Describing Dora Carrington as 'Beyond Bloomsbury' is a double edged sword. Undoubtedly it is sound marketing to attach a familiar name to a relatively unknown artist, but the cosy Charleston clique are a very marmite bunch. Even the clever suggestion that Carrington is 'more than' Bell, Grant and co might well be enough to put some people off. More importantly, the association is tenuous, focusing more on biography than art, and it highlights the big problem in dealing with Carrington - her complicated, tragic life gets in the way. The best thing to do - and the best thing the curators at Pallant House could have done - is to ignore the personalities and concentrate on the paintings. Unfortunately, they try but don't succeed.
Another barrier to understanding Carrington: her art was varied and variable. Dotted throughout the exhibition are loosely painted, washed-out works which could indeed fit into that Bloomsbury aesthetic. The watercolour of Spanish Soldiers at a Stream with its flattened background pattern of verticals and arcs and elongated figures reduced to khaki-ed anonymity is an extreme example of this. Her characterful portrait of the cedar tree at Tidmarsh, although it bridges the gap to her more recognisable strong-coloured chunkiness, has the same scrappy linearity. Then we get Carrington the craftsman, obsessively decorating her homes and the objects in them, and making a bit of money on the side with 'tinseled pictures' using textured tin foil on glass. The evidence here is sketchy - old photographs and a few surviving pieces. The style seems almost fin-de-siècle fairy-tale in its sugary colours and curving, dapple-brushed figures. Her often reproduced Iris Tree on a Horse is one of the few occasions in which she transferred this decorative style into an oil painting.

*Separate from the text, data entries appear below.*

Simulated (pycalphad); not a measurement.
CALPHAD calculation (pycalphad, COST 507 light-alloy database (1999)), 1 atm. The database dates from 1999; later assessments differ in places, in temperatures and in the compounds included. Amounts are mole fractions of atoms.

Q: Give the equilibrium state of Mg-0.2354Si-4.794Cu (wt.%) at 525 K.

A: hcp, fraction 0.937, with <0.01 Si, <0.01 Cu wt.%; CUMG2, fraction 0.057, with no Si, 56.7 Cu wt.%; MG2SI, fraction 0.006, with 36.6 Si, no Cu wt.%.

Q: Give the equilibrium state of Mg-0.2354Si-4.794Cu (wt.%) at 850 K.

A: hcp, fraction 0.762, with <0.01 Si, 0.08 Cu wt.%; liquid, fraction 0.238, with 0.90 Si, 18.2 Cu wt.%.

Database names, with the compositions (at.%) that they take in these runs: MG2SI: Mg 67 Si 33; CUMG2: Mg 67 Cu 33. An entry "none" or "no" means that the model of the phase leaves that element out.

So far so Bloomsbury, perhaps, but if you want to get to the heart of Carrington's art you need to start at the beginning, with the Slade. It is represented here by skillfully rendered nudes, for which she won prizes (an exhibition of UCL's collection of Slade student work is one I would really like to see). Carrington was one of a prodigious group of students: a photo from around 1912 shows her alongside Stanley Spencer, Mark Gertler, Christopher Nevinson; other contemporaries included David Bomberg and Paul Nash. Leaving aside the fraught, possibly abusive relationship Carrington had with Gertler, these are the artists who most closely share her aesthetic vision. Most of them, at some point, exploited a pseudo-naive style which, rather in the way New Objectivity did in Germany, could show the world in all its oddness by appearing to simply show reality. Carrington's two great landscapes in show here, The Farm at Watendlath and Spanish Landscape with Mountains, exemplify this. Watendlath has a brooding creepiness, as otherworldly as a Tolkien illustration it foregoes tweeness in favour of proto-Surrealist unease. Meanwhile, the Spanish countryside is evoked in bodily forms reminiscent of Ithell Colquhoun.
It is, however, in portraiture that Carrington really shines. From the Van Gogh-like salt of the earth solidity of Mrs Box to the crumpled pastiness of EM Forster, she approaches her sitters with utter conviction and confidence. She treats pots of flowers with the same solemnity. Tellingly, when she paints herself, she resorts to style over substance, retreating behind cap, pantaloons and strong outlined colour-blocks which remind one of Mary Cassatt's prints. She twists, already in the process of departing, as if wary of giving up too much of herself. The filmed cavorting, the long-fringed 'crop-head', the lack of signed works and reluctance to exhibit: this was a woman who didn't want to be exposed. It is this self-portrait, above all, which makes me reluctant to jump on the biographical band waggon. Her life is there in her painting - Lytton Strachey, Gerald Brenan, Mark Gertler, Ralph Partridge, Tidmarsh. Would she really have wanted us to flesh it out any more, to analyse and agonise, to empathise and pity?
Pallant House do a great job of promoting British twentieth century art and they have a solid track record in promoting lesser known, especially women, artists. Dora Carrington deserves the recognition and this show succeeds best when it lets her art speak for her. It is ultimately frustrating that the curators can't quite resist bringing in the two 'B's. Ignore biography, in my view Dora Carrington is far, far beyond Bloomsbury.